So, what is the “trope” they were enraged by? The far-left regards it as a right-wing conspiracy theory to state Soros does such things as orchestrating and funding the rioters whose violence has shaken America in recent weeks and months. Indeed, leftists have become quite skilled at using the fact that Soros is Jewish to cast even factual discussions of his political activities as antisemitic attacks.

In a startling jump in logic, the executive committee archly averred: “The odious, anti-Semitic conspiracy theory that billionaire George Soros is a puppet master controlling America’s big cities does not deserve a mainstream voice, especially at a time when hate crimes are rising.”

Soros’s son, Alexander, piled on, charging Kass with being a tool of a “white supremacy” cabal that blames Jews for urban riots. “The logic is simple,” he wrote, “Those who promote these lies want you to believe that Black and brown people are not smart or strategic enough to organize such actions themselves, so Jews must be pulling the strings. Evil Jewish financiers want to somehow replace white people with supposedly more pliant people of color.”

Yet Kass said or implied nothing of the sort. His column said nothing about Soros’s ethnicity or religion, only his political activities. Anyone who regularly reads his work knows Kass doesn’t believe or traffic in antisemitic conspiracy theories. For supposed journalists dedicated to reporting the facts, the executive committee’s leap into this fanciful conclusion was stunning, unprofessional, and, frankly, just plain stupid.

Cancel culture cronies locally and in the media, however, quickly and mindlessly repeated the smear. So the newspaper acted: Tribune Editor-in-Chief Colin McMahon demoted Kass from the spotlighted landscape of Page 2, where the once legendary Chicago columnist Mike Royko roamed, back into the corral where other columnists reside to help “maintain credibility of news coverage.”

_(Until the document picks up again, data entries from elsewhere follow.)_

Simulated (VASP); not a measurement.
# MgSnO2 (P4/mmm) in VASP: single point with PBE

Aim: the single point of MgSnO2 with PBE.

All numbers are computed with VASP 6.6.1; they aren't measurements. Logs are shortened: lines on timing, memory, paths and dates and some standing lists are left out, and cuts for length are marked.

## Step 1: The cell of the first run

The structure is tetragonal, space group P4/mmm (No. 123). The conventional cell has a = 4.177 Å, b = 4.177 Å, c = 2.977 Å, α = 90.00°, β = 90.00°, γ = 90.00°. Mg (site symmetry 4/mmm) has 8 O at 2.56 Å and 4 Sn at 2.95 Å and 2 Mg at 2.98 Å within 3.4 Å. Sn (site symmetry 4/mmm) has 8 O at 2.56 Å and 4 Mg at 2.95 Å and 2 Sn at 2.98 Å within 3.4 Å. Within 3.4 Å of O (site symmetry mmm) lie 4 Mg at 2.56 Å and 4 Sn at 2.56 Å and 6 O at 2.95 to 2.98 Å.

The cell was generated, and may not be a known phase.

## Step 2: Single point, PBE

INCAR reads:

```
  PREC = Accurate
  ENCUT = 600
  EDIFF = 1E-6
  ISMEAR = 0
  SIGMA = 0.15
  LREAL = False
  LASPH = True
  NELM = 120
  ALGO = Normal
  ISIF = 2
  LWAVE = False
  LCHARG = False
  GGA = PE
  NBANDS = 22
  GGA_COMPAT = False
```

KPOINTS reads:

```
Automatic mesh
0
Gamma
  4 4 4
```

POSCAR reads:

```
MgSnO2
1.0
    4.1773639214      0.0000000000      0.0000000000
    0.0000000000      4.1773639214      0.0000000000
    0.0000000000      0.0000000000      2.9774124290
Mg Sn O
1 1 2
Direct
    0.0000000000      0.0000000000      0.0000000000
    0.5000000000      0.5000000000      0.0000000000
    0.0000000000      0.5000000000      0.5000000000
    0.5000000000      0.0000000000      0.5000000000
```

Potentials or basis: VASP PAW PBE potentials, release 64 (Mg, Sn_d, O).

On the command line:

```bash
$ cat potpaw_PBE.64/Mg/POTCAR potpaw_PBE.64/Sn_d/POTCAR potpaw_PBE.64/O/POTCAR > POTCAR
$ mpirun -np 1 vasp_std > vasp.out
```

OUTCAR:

McMahon justified the move by saying he had long planned the move of Kass and other columnists appearing in the news section into the editorial section to help readers distinguish between news and opinion. We’re to believe the timing of the move was merely “coincidental.” McMahon didn’t elaborate on whether he agreed with the executive committee that Kass was soiling the paper’s credibility.

Kass is the only conservative columnist who regularly appears in the Tribune. As a voice that is rarely heard in deep blue Chicago, Kass long has received the fisheye from co-workers in the newsroom. So the executive committee’s attack, while unexpected, isn’t too surprising. He also has declined, as is his right, to join the union. His critics did not cite those reasons in their letter, but his conservativism, especially on the cultural side, makes him a tempting target.

Perhaps his critics expected that Kass, like other cancel culture targets, would humbly apologize in the vain hope that the mob would back off. Quite the contrary. In a follow-up column, “What happened to an America where you could freely speak your mind?” Kass wrote:

I will not apologize for writing about Soros. I will not bow to those who’ve wrongly defamed me. I will continue writing my column … And I will not soil my name by groveling to anyone in this or any other newsroom.

He detailed examples of newspapers that had similarly pointed out the fact of Soros’ influence but were not accused of antisemitism. “The larger question is not about me,” he wrote, “or the political left that hopes to silence people like me, but about America and its young. Those of us targeted by cancel culture are not only victims. We are examples, as French revolutionaries once said, in order to encourage the others.”

Throughout all this, the Tribune’s management conspicuously and sadly failed to defend its 35-year employee who had started his career there as a copy boy. As Kass pointed out, “Newspaper management has decided not to engage publicly with the union. So I will.”

The response might have surprised the executive committee, who argued that Kass had prompted many readers to criticize the column in “stark terms” and cancel subscriptions. Instead, thousands of readers rose to his defense in emails, social media, and letters to management. His Facebook page was flooded with supportive comments. Because of the ridiculous and unfair treatment of Kass, some threatened to cancel their subscriptions or said they already had.

In another follow-up column, “Thanks for your support, and a recommendation for a movie about false narratives,” he summed up his motivation: “I haven’t been canceled. And I expect to keep writing as long as I can. In the few letters I’ve been able to answer, I’ve been asked, with all that’s gone on, with all the pressure and the trolls, why do I keep on writing? To encourage the others, I say. To encourage the others.”